Go Beam Pipeline
Introduction
This project contains a pipeline with a number of IO transforms developed with the Apache Beam Go SDK. The pipeline
reads from a source and writes to a sink. Which source and sink to use can be configured in a templated yaml file, which
is passed to the program as an argument. Example configuration is in the examples/config folder.
Supported sources:
- BigQuery
- Cloud Storage (avro, csv, json, parquet)
- Cloud SQL (MySQL, PostgreSQL)
- Elasticsearch
- Firestore
- Memorystore (Redis)
- MongoDB
Supported sinks:
- BigQuery
- Cloud Storage (avro, csv, json, parquet)

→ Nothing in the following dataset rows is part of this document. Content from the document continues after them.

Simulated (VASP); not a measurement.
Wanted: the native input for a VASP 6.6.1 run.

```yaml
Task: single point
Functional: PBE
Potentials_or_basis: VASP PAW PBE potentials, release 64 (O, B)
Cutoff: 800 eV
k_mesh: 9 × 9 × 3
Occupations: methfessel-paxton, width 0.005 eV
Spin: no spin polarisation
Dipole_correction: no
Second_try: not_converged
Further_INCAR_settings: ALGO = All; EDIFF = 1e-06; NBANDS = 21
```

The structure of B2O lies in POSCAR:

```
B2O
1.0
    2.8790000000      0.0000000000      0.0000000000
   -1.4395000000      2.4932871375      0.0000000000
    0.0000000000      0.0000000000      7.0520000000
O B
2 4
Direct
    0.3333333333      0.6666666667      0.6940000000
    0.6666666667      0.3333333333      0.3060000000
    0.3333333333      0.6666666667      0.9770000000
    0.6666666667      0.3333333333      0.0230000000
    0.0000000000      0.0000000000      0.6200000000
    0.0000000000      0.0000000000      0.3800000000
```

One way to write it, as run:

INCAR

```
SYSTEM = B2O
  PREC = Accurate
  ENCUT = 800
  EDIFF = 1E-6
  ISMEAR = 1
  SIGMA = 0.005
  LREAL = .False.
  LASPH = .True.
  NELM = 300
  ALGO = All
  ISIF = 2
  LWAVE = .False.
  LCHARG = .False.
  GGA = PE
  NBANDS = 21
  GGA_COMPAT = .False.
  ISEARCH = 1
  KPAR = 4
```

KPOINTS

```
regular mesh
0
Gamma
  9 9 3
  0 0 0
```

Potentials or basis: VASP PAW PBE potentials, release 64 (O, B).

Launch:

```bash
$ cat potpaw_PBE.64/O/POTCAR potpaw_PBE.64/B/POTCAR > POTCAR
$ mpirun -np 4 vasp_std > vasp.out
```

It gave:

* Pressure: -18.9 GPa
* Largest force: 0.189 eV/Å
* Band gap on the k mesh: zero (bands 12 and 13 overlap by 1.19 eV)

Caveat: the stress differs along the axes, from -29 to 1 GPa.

- Cloud SQL (MySQL, PostgreSQL)
- Elasticsearch
- Firestore
- Memorystore (Redis)
- MongoDB
Prerequisites
- Go version 1.19
- Gcloud CLI
- Docker
Development
Setup
Install dependencies
go mod download
Testing
Run unit tests
go test ./... -short
Run unit tests and long-running integration tests
go test ./...
Running with DirectRunner
Set variables
Variable |
Description |
CONFIG_PATH |
Path to configuration file (local or GCS path) |
PROJECT |
GCP project |
BUCKET |
Bucket for data storage (if source or sink is GCS) |
Run pipeline
go run main.go --configPath=${CONFIG_PATH} --project=${PROJECT} --bucket=${BUCKET}
Deployment
Set variables
Variable |
Description |
CONFIG_PATH |
Path to configuration file (local or GCS path) |
PROJECT |
GCP project |
BUCKET |
Bucket for data storage (if source or sink is GCS) |
REGION |
Compute region |
SUBNETWORK |
Subnetwork |
SA_EMAIL |
Email of service account used for Dataflow. Needs the roles:
roles/dataflow.worker roles/bigquery.dataEditor roles/bigquery.jobUser roles/datastore.user roles/storage.objectAdmin
|
DATAFLOW_BUCKET |
Bucket for Dataflow staging data |
Running with DataflowRunner
go run main.go \
--configPath=${CONFIG_PATH} \
--project=${PROJECT} \
--bucket=${BUCKET} \
--runner=dataflow \
--region=${REGION} \
--subnetwork=${SUBNETWORK} \
--service_account_email=${SA_EMAIL} \
--staging_location=gs://${DATAFLOW_BUCKET}/staging \
--job_name=${JOB_NAME}-$(date +%s)